The Company paid closing costs in the amount of $500 to the Lender in conjunction with this annual renewal of the revolving line of credit. Borrowings under the revolving line of credit are collateralized by a security interest in the Company's $300,000 certificate of deposit with the Lender and by a security interest in substantially all of the Company's accounts receivable, inventory, machines and equipment, furniture and fixtures, and proceeds of the foregoing, as well as by personal guarantees of the Company's President and CEO and its Executive Vice President and CFO. The revolving line of credit includes affirmative and negative covenants and Events of Default which are customary for this type of indebtedness. Included within the foregoing are provisions which generally prohibit the payment of any dividends on the Company's stock and limit the Company's ability to make new capital expenditures without the consent of the Lender (subject to an exception for the incurrence of any new indebtedness in an amount less than $50,000).
This revolving line of credit was originally entered into last year in conjunction with a new $980,000 credit facility with the Lender, which also included a 60-month term loan in the amount of $180,000 with terms as to covenants, interest rate and security which parallel those of the revolving line of credit. As of May 5, 2008, the remaining principal balance outstanding under the related term loan was $148,485.
The foregoing description of the annual renewal of the revolving line of credit and the related security documents is qualified by reference to the full text of the documents, which are filed as exhibits to this report.
The following Exhibits are filed pursuant to Item 9 of this Report:
Exhibit No. Description
10.30 Business Loan Agreement and Promissory Note between the Company and
Gateway Bank and Trust Company, dated as of April 25, 2008, for
$800,000 Revolving Line of Credit. Filed herewith.
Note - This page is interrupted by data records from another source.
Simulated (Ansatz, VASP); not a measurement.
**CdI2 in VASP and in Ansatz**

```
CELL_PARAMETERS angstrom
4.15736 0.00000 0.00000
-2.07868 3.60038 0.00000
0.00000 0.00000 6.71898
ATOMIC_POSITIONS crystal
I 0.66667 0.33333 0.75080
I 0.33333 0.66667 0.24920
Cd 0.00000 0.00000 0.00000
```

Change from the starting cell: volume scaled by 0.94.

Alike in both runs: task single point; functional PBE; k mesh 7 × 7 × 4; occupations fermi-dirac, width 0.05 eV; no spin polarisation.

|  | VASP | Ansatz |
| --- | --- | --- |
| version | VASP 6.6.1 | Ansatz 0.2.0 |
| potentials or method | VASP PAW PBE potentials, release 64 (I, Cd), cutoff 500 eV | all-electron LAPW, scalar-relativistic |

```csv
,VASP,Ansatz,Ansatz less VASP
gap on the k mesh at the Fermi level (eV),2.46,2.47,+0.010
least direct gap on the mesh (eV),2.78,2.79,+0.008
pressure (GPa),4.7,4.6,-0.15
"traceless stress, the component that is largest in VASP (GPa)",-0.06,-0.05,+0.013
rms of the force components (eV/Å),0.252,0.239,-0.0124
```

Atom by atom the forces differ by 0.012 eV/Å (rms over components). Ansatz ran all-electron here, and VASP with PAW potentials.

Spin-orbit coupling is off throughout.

10.31 Commercial Security Agreement between the Company and Gateway Bank and
Trust Company for $800,000 Revolving Line of Credit, dated as of April
25, 2008. Filed herewith.
10.32 Assignment of Deposit Account between the Company and Gateway Bank and
Trust Company for $800,000 Revolving Line of Credit, dated as of April
25, 2008. Filed herewith.
10.33 Letter Agreement, dated as of May 8, 2008, between the Company and
Gateway Bank and Trust Company. Filed herewith.